Have you ever wondered what Peter was feeling when they recognized that the stranger on the shore was Jesus?

Joy?  Fear?  Dread?  Desperation?  All of the above?

Maybe it was the first time Peter saw Jesus after He had risen from the dead.  Some commentaries theorize that it was so.  Perhaps it was not.  Probably Peter had already seen Him somewhere else.  But could one or even two brief encounters assuage the deep grief and remorse over his denial?  So far as we know from Scripture, if he did see Jesus earlier, there was not a private conversation between them.  Yet the unbelievable (though predicted!) had happened.  Jesus was not dead.  How could Peter possibly let another opportunity go by without making things right?

Perhaps Peter thought he could have a moment alone with Jesus while the others were tending to the boat and the fish.  Perhaps he somehow knew this would be the last time they would see Him.  Perhaps he didn’t think at all.  Perhaps it was a surging tidal wave of emotion that propelled him over the side of the boat and into the water.

I only wonder.  As I was recently listening to this old favorite by Michael Card, I felt the lyrics in a whole new way – aching with the intensity of emotions from such a scene.  Jesus is standing on the shore.  He is not dead. A glorious hope cut through the gloom in Peter’s soul.  Maybe he would not live the rest of his life with the crushing guilt of denial.  As humans we know the finality of death all too well.  Hearts can’t be mended, apologies can’t be made, hatchets can’t be buried.  It is over.

But Jesus is alive.  Yet, still, the grief over what had been done.  How could he approach the Lord?  What a juxpositioning of joy, dread, and desperation.

All of this Jesus well knew.  Was it possible that He rigged the whole thing solely for the redemption of Peter?

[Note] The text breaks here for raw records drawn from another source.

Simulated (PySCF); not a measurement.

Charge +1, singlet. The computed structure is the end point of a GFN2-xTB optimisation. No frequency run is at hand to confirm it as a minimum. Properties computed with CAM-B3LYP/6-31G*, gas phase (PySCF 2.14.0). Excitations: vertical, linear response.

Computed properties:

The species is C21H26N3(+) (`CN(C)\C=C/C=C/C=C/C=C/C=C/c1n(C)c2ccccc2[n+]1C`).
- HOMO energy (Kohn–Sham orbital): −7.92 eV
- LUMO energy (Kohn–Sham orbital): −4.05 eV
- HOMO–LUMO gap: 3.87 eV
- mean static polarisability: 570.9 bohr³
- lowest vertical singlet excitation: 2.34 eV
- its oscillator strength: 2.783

We do not have record of any private conversation until Jesus began asking Peter about love.  I wonder how much Peter actually comprehended what Jesus was doing.  Perhaps not entirely, since he was offended by the third question.  But restoration had happened, through the infinite wisdom and tenderness of the Master.  What Jesus had said long ago, even then knowing what Peter would do, was still true.  Peter would be the rock on which He would build the church.

How I wonder how many things changed in Peter that day.  Amid the swirling emotions, whether he knew it or not, he had experienced the power of life over death.  Life conquered the grave to give him a precious gift of reconciliation in the flesh, and even more so, a testament to the restoration of our souls.